Converts pressure to a new unit (inplace).

Parameters#

p_unit: str
String identifying the pressure units to convert to (e.g. ‘bar’, ‘Pa’, ‘mbar’, or any pressure unit recognized by the astropy.units library). If =’unspecified’, no conversion is done.

file_p_unitstr, optional
String to specify the current pressure unit if it is unspecified or if you have reasons to believe it is wrong (e.g. you just read a file where you know that the pressure grid and the pressure unit do not correspond)

convert_kdata_unit(kdata_unit='unspecified', file_kdata_unit='unspecified')#

Converts kdata to a new unit (inplace).

Parameters#

kdata_unit: str
String to identify the units to convert to. Accepts ‘cm^2’, ‘m^2’ or any surface unit recognized by the astropy.units library. If =’unspecified’, no conversion is done. In general, kdata should be kept in ‘per number’ or ‘per volume’ units (as opposed to ‘per mass’ units) as composition will always be assumed to be a number or volume mixing ratio. Opacities per unit mass are not supported yet. Note that you do not need to specify the ‘/molec’ or ‘/molecule’ in the unit.

file_kdata_unitstr
String to specify the current kdata unit if it is unspecified or if you have reasons to believe it is wrong (e.g. you just read a file where you know that the kdata grid and the kdata unit do not correspond)

class petitRADTRANS.opacities.correlated_k_binning.Ktable(filename=None, p_unit='unspecified', file_p_unit='unspecified', kdata_unit='unspecified', file_kdata_unit='unspecified', remove_zeros=True, mol=None, **kwargs)#

Bases: Data_table

A class that handles 4D tables of k-coefficients.

Based on the Data_table class that handles basic operations common to Xtable.

Based on the Ktable_io class that incorporates all io routines (read/write_xxx for all the xxx supported formats).

filename = None#

read_hdf5(filename=None, mol=None, wn_range=None, wl_range=None)#

Initializes k coeff table and supporting data from an hdf5 file (compatible with Exomol format)

Parameters#

filestr
Name of the input hdf5 file

write_hdf5_common(f, compression='gzip', compression_level=9, p_unit=None)#

Method that writes datasets and attributes that are common to X and Ktables.

Parameters#

f: h5py file instance
The file to write that is created in daughter classes

write_hdf5(filename, compression='gzip', compression_level=9, kdata_unit=None, p_unit=None, exomol_units=False)#

Saves data in a hdf5 format

Parameters#

filename: str
Name of the file to be created and saved

exomol_units: bool (optional)
If True, data are converted back to cm^2 and bar units before being written.
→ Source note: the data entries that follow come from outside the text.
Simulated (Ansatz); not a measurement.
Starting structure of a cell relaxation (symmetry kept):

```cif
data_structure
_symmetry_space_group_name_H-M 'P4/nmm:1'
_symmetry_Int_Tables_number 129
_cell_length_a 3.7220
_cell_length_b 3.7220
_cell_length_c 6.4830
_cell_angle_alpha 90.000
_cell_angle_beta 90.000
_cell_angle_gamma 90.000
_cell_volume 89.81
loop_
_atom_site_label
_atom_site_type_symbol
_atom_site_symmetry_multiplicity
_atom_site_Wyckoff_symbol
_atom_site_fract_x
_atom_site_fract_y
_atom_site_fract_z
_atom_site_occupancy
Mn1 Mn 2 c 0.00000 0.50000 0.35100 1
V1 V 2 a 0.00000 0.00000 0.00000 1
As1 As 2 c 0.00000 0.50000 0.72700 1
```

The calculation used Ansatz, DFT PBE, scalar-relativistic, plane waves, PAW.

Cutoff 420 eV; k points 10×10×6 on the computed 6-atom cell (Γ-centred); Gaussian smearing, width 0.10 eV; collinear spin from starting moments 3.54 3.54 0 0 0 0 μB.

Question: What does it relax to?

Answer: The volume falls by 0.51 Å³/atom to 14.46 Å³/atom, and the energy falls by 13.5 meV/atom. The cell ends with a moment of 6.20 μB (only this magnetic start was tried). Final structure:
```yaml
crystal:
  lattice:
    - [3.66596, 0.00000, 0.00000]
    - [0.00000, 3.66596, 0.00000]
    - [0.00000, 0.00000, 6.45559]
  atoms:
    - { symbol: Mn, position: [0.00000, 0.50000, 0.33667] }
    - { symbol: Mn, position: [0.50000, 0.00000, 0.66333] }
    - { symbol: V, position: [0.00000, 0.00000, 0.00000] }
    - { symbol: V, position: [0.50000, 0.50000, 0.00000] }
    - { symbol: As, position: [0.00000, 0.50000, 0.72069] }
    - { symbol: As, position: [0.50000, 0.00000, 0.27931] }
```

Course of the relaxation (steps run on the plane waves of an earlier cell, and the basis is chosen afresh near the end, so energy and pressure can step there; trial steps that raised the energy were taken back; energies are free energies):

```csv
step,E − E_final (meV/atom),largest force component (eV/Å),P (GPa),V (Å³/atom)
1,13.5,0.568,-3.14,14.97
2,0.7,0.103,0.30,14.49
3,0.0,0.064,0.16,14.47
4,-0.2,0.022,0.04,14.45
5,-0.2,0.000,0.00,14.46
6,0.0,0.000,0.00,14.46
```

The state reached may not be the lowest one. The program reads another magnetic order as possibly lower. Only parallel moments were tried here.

bin_down(wnedges=None, weights=None, ggrid=None, remove_zeros=False, num=300, use_rebin=False, write=0)#

Method to bin down a kcoeff table to a new grid of wavenumbers (inplace).

Parameters#

wnedges: array, np.ndarray
Edges of the new bins of wavenumbers (cm-1) onto which the kcoeff should be binned down. if you want Nwnew bin in the end, wnedges.size must be Nwnew+1 wnedges[0] should be greater than self.wnedges[0] (JL20 not sure anymore) wnedges[-1] should be lower than self.wnedges[-1]

weights: array, np.ndarray, optional
Desired weights for the resulting Ktable.

ggrid: array, np.ndarray, optional
Desired g-points for the resulting Ktable. Must be consistent with provided weights. If not given, they are taken at the midpoints of the array given by the cumulative sum of the weights

petitRADTRANS.opacities.correlated_k_binning.rm_molec(unit_name)#

Removes “/molecule” or “/molec” from a unit string.

Parameters#

unit_name: str
String to be changed.

Returns#

str
The unit name without the ending “/molecule” or “/molec”

petitRADTRANS.opacities.correlated_k_binning.rebin(f_fine, fine_grid, coarse_grid)#

Computes the binned version of a function on a coarser grid. The two grids do not need to have the same boundaries.

Parameters#

f_fine: array, np.ndarray
Function to be rebinned, given on the fine_grid.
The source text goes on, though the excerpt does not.